You know that I don't get into political analysis. So I'm not going to waste my time and yours with a long-winded column about Tuesday's election. But I do have to bring up two points, which I haven't seen or heard mentioned anywhere else.
One has to do with the results of the Congressional race in one section of Ohio.
James Traficant was thrown out of the House of Representatives in July for ethics violations -- and when Congress says you're unethical, that's really saying something. He was also tossed into a federal prison, where he's serving eight years after being convicted of bribery and racketeering. However, since the law doesn't prohibit a felon from running for Congress, even while he's in the slammer (!), he was a candidate in Tuesday's election.

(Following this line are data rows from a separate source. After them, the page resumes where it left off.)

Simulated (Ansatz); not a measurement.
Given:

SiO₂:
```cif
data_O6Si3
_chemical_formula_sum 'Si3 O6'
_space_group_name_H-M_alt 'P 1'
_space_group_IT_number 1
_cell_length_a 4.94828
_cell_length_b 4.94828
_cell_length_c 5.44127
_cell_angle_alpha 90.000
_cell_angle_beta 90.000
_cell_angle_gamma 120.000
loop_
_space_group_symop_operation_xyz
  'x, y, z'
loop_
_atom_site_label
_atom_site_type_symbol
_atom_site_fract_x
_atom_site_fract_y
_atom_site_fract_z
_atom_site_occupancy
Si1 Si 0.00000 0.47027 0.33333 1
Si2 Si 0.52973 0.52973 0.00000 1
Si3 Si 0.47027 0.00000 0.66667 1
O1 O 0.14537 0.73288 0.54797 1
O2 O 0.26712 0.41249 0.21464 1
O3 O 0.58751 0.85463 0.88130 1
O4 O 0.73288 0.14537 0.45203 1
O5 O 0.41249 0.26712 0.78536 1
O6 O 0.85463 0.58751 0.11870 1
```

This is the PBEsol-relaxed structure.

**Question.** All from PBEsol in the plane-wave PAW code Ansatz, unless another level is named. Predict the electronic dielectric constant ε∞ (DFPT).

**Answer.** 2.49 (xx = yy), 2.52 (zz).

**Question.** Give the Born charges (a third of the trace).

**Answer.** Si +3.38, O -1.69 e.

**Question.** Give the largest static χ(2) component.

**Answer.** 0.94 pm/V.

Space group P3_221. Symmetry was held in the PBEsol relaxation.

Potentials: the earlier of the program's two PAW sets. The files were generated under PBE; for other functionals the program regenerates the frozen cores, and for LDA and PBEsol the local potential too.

No, he didn't win. In fact, he came in a distant third. But he did get 15% of the vote. That works out to more than 27,000 people. Twenty-seven thousand people who thought their best choice for Congress this year would be a convicted felon whose home address is a cell number. He'd be a good choice to represent their best interests. A man for whom "homeland security" now comes down to whether the guy next to him in the prison laundry is carrying a shiv.
Weirder still is that Traficant had a campaign headquarters -- not in the prison -- where about 40 people gathered to watch the returns and cheer him on that evening. Maybe they were hoping for Traficant to get a come-from-behind surge. Although, since he's in prison, that's probably not a phrase he wants to hear.
That tells you one of two things. Either the people in that part of Ohio are downright loopy (and the fact that they had voted for Traficant several times before was already evidence of that), or it's the ultimate public proclamation on politicians: why vote for a possible crook when you can vote for a convicted one?
But on the question of bizarre balloting, nothing beats the question of cockfighting.
If you had asked me -- or most Americans, for that matter -- whether cockfighting was still legal anywhere in the US at this point in our history, I would have bet that it wasn't. I would have been dead wrong.
After what the state's largest newspaper termed "years of emotional and legal wrangling on both sides," the fine people of Oklahoma voted Tuesday on Question 687, which asked whether cockfighting should be banned in their state.
The answer was yes, and the margin of victory -- 130,000 votes -- could be considered resounding. What's troubling, however, is that over 438,000 Oklahomans voted "no." In other words, they were in favor of cockfighting!!
One of the opponents of the measure said that he wanted to keep it legal, because cockfighting has long been a part of the state's culture. Now there's something you don't see very often -- someone using the words "cockfighting" and "culture" in the same sentence, let alone in the same legal argument!
I suppose there may be a logical explanation for that many people coming out in favor of cockfighting. It's possible they were in a hurry and didn't read the whole question -- thus never seeing the "fighting" suffix.
The people of Oklahoma and Ohio probably think that California is the land of oddballs. But until the Golden State elects Robert Downey Jr. and Winona Ryder as its Senators, the title rests in one of the "O" states. So, Oregon, whatcha got?